What we have seen recently in the market is the depreciating euro against the dollar due to Fed's statement less dovish than expected. Additionally, we saw some poor Eurozone unemployment data and consumer price index down to 0.7% (lowest rate in four years). These all had a bad influence on euro.
Let us take a look at the possible threats for the euro in the near future:
At the Fed's widely expected announcement on Wednesday, it maintained its optimistic assessment of "growing underlying strength in the broader economy." Another risk is some testimony from Janet Yellen at her congressional approval hearings that may up taper expectations. Simply, Fed taper uncertainty drives markets into volatility and put open positions in jeopardy.
At this stage, we must be watching carefully the non-farm payroll data that will be announced on 8 Nov.

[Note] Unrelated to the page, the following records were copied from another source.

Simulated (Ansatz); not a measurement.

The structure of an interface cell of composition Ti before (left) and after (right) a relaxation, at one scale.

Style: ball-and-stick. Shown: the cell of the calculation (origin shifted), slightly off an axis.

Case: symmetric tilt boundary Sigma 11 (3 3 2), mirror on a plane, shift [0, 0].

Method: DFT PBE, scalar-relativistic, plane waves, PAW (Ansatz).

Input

Worrisome Macro Trends in the Eurozone
Last summer, we had some better-than-expected data from the Eurozone that spurs optimism. The market consensus was that the Eurozone was back in the spotlight. PMI polls demonstrated that the economy had clear signs of recovery. Apart from this, Spain's economy exited a two-year recession. These are all remarkable fundamentals that drive the euro upside.
There are also some special cases that may establish some downside risks for the euro. For example, Greece and Portugal hope to get the new tranche of bailouts in 2014. The contrary situation may lead to new undesirable political risks in the Eurozone.
An appreciating euro against the dollar will hurt the exports of Euro Area countries. In such a case, ECB will cut interest rates to stimulate the export, or another LTRO may be crucially necessary.
On the other hand, the expected regulations in the Eurozone banking system may end up with a sharp rise in the euro demand. Because in order to comply with the new regulations, the European banks will have to sell their assets outside the Euro Area, that are classified as "risky" in the stress tests.
However, expectations for a downside trend line on EUR/USD is much stronger.
EUR/USD is now being traded at 1.35 and, sank from 1.38. This decrease is mainly caused by the development I mentioned above and euro's weakness may persist this week too and its break below 1.34 against dollar will come as no surprise.
The first rule in the financial markets is to be calm for making good assessment decisions. The current volatility makes this rule much more significant at this stage, as we have to be careful in the market today, than we have never been before.